Why Journey?
In ancient times, shaman masters had a rigorous training regimen for their charges. Some of the methods they employed were extreme, even brutal, such as regular beatings, or forcing the student to undertake a quest which seemed to virtually guarantee their death. Later on, as we can see from the Meso-American record, they used methods like the sun dance, a grueling ordeal that included skin piercing and exhaustion. Also cave sitting, in which the shamanic apprentice would sit in a cave, known to have high, yet non-lethal, levels of CO2 in it. I’m sure there were hundreds more besides, but the point of these trials was not to test the determination of the student, but instead to break down the student’s ego. Or more accurately, to introduce the apprentice to what’s underneath it.
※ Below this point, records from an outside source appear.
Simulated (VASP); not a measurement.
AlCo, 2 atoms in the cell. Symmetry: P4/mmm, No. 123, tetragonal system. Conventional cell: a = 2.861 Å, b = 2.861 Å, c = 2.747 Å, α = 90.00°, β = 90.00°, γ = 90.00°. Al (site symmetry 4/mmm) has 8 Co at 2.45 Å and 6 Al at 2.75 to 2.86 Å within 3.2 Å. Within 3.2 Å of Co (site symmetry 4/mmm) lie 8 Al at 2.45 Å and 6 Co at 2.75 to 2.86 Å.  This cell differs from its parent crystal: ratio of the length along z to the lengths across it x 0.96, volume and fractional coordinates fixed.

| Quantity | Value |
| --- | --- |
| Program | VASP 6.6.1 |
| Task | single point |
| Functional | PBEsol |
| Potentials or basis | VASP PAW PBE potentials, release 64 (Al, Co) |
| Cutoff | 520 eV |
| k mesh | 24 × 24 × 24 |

Now, we all need an ego. It is the sense of self that helps us to navigate the physical world. But for shamans, it gets in the way. It is a hindrance to shamanic performance. Everything that gets in the way between the soul and the world, everything that presents a barrier between the shaman and the Spirits, is a problem. Conventional wisdom refers to a competent shaman as “a hollow bone”, a clear conduit between the world of spirit and this world. One of my close friends had a Native American teacher who asked, “How can you be a hollow bone if you are full of shit?”
It will help to understand how we get so full of it, and why it’s so hard to get free.
When we are born, we are a pure soul, uncluttered and pristine. Psychologists call this the Tabla Rasa, the blank slate. For the first fourteen years or so of our life, parents, siblings, school, church, extended family and peers fill us full of behavioral programs, opinions, indoctrination, trauma, emotional responses, and all kinds of other things. All that stuff from all those sources sits right on top of our pure soul. Just like a computer, we are loaded with those behavioral programs that dictate everything from how and where to pee, to how to relate to elders or how to act professionally. Pretty soon, the programs loaded into us by the world are what is expressed by us as we operate in the world. The programs themselves run our lives. The pure soul, quietly slumbering underneath all this, whispers so softly it cannot be heard above the drone of the world and our own mental chatter, or if it is heard, it’s message is garbled as it passes through the resident programming. Even more simply put, until we get underneath the programming, we are not ourselves, quite literally. We are little more than programmed responses to familiar stimuli.
The only way we can get to the soul, our true self, so that it is able to express in the world, is to get underneath all the stuff that sits on top of it. Piling more indoctrination on top of everything else certainly can’t accomplish that. What we need to do as shamans is to learn a way to get around the ego. But in this day and age, we can’t beat our shamanic apprentices, or pierce them, or send them out on a glacier to fend for themselves for a week in order to get underneath the programming.
This is why we journey.
Journeying is the foundation of modern shamanism. Simply put, what journeying does is allow us to push the everyday ego/reality aside. It propels us deep into our own psyche, bypassing much of the programming that lies between us and our pure soul and the spirits. With practice, we can come close enough to these clear energies with journeying so that they can vividly express through us. In certain more advanced shamanic training, aspirants forge a link with their soul so that the soul itself expresses constantly and unfettered in the world, unobscured by personal history or ego.
In the early stages of shamanic training, it is very important to journey as frequently as possible so as to get familiar with the process of setting the everyday mind aside. On those days in class when we journey all day long, like this last time, we are pushing you further and further into the deep trenches of your being. You may have found that at the end of the last session you were tired, in need of stimulation, or mildly irritated. These are all manifestations of the ego. Remember, your ego thinks it is the one in charge. It’s been running the show all these years and it is highly resistant to any change that could put it out of business as the King or Queen of your world. The greater the struggle, the higher the level of irritation, fear, frustration, tiredness, or discomfort you experience on these marathon journey days, the more likely it is that your ego is wrestling with you so that it won’t get sent to the corner.
In this instance there is only one answer.
Journey. Journey. Journey.
Even if you don’t have any other intent than to explore non-ordinary reality, try to find at least 15 minutes each day to journey. This practice will ease your discomfort by repeatedly immersing you in the clarity of the energies of the spirits and your own soul. The more you do it, the more programming you can get underneath, and the clearer and more effective your shamanic work/experience will be. If the goal is to get in touch with the soul and the spirits so that you can make a difference to your clients and the world, then the means to get that done is to practice the methodology that allows you to accomplish that. That methodology is journeying. It is the center of the shamanic universe and the foundation upon which we build the rest of the teachings. Embrace it with joy and dedication. You and your shamanic practice will be the better for it.